Now John’s disciples and the Pharisees were fasting; and people came and said to [Jesus], “Why do John’s disciples and the disciples of the Pharisees fast, but your disciples do not fast?” Jesus said to them, “The wedding guests cannot fast while the bridegroom is with them, can they? As long as they have the bridegroom with them, they cannot fast. The days will come when the bridegroom is taken away from them, and then they will fast on that day. (Mark 2:18-20)
I’m not surprised that today’s Gospel lection gets classified as a text about the spiritual discipline of fasting in the Bible I’m using from Renovaré, which defines fasting as “the voluntary denial of an otherwise normal function for the sake of intense spiritual activity.” Clearly, there are significant benefits to this discipline — e.g., “it reminds us that we are sustained by every word of God and it restores balance in a believer’s life regarding priorities and nonessentials.”
But in a time when we are involuntarily denied so many normal functions, it feels like “balance” should instead push us to practice the other spiritual discipline present in this story: celebration.
It’s the last of the disciplines defined by Renovaré, but certainly not the least. Celebration “manifests in endless ways: singing, dancing, laughing, as well as taking advantage of celebrating festivals, holidays, and the milestones of life.” And even in an act as mundane as a meal.
After all, the reason the question of fasting came up is that Jesus and his disciples were eating with Levi (soon to become Matthew), his tax collector friends, and other “sinners.” Whether it was just the “dinner” of Mark’s spare account (2:15) or the “great banquet” described elsewhere (Luke 5:29), any meal is a chance to celebrate how God has blessed us: with life itself, sustained by food; with beauty, evident in the needlessly wondrous diversity of foods and drinks; with love, as we share an intimate experience with family and friends; and with grace, as we pray to a Christ who came “to call not the righteous but sinners” (Mark 2:17) — like Levi, and like us.
Celebration reminds us that “God loves to celebrate and loves even more when we, as his people, join him in celebrating all the wonderful things he has done for us.” If that’s all we take away from this passage, maybe it’s not enough.
Indeed, I don’t want to get caught up in trying to interpret the metaphor that ends this brief reading. As I read those verses today, I cared less what distinguished new wineskins from old and more that Jesus was undoubtedly pointing to the wine on the table in front of him.

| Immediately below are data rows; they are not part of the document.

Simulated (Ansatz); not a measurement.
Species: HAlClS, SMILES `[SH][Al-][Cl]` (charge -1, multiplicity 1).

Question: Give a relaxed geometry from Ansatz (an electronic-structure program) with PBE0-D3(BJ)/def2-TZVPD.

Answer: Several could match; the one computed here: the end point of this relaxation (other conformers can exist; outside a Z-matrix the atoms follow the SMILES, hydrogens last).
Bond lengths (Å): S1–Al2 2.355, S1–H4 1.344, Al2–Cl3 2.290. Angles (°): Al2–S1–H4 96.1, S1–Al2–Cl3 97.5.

That’s Mark’s earliest portent that the “bridegroom” would soon be taken away, to bleed on a cross. (And I can’t help thinking that it’s now been almost seven months since I last shared in the sacrament of communion. There’s a fast for you.) But given that we’re in the second chapter of one gospel, it’s hard not to think of another, describing a more famous meal whose guest list includes Jesus and his disciples. Among many other things, John’s story of that wedding feast at Cana — filed with Celebration in my Bible’s index of spiritual disciplines — reminds us that our bridegroom shares his grace as lavishly as he shared that wine.
What can his disciples do but discipline ourselves to celebrate as joyfully?